Revised: February 13, 2015

Published: March 12, 2015

**Keywords:**complexity theory, algorithms, complexity classes, completeness, samplable distributions

**Categories:**complexity theory, algorithms, complexity classes, completeness, samplable distributions

**ACM Classification:**F.1.3

**AMS Classification:**68Q17, 68Q15

**Abstract:**
[Plain Text Version]

We consider the problems of deciding whether the joint distribution sampled by a given circuit has certain statistical properties such as being i.i.d., being exchangeable, being pairwise independent, having two coordinates with identical marginals, having two uncorrelated coordinates, and many other variants. We give a proof that simultaneously shows all these problems are $\CeP$-complete, by showing that the following promise problem (which is a restriction of all the above problems) is $\CeP$-complete: Given a circuit, distinguish the case where the output distribution is uniform and the case where every pair of coordinates is neither uncorrelated nor identically distributed. This completeness result holds even for samplers that are depth-$3$ circuits.

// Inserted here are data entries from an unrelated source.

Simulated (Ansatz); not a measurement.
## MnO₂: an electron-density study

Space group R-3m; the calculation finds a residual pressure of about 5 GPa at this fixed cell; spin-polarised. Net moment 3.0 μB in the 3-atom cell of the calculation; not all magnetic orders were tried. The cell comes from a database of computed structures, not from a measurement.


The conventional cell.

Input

We also consider circuits that are $d$-local, in the sense that each output bit depends on at most $d$ input bits. We give linear-time algorithms for deciding whether a $2$-local sampler's joint distribution is fully independent, and whether it is exchangeable.

We also show that for general circuits, certain approximation versions of the problems of deciding full independence and exchangeability are $\SZK$-complete.

We also introduce a bounded-error version of $\CeP$, which we call $\BCeP$, and we investigate its structural properties.

An extended abstract of this paper appeared in the Proceedings of the 31st International Symposium on Theoretical Aspects of Computer Science (STACS), 2014.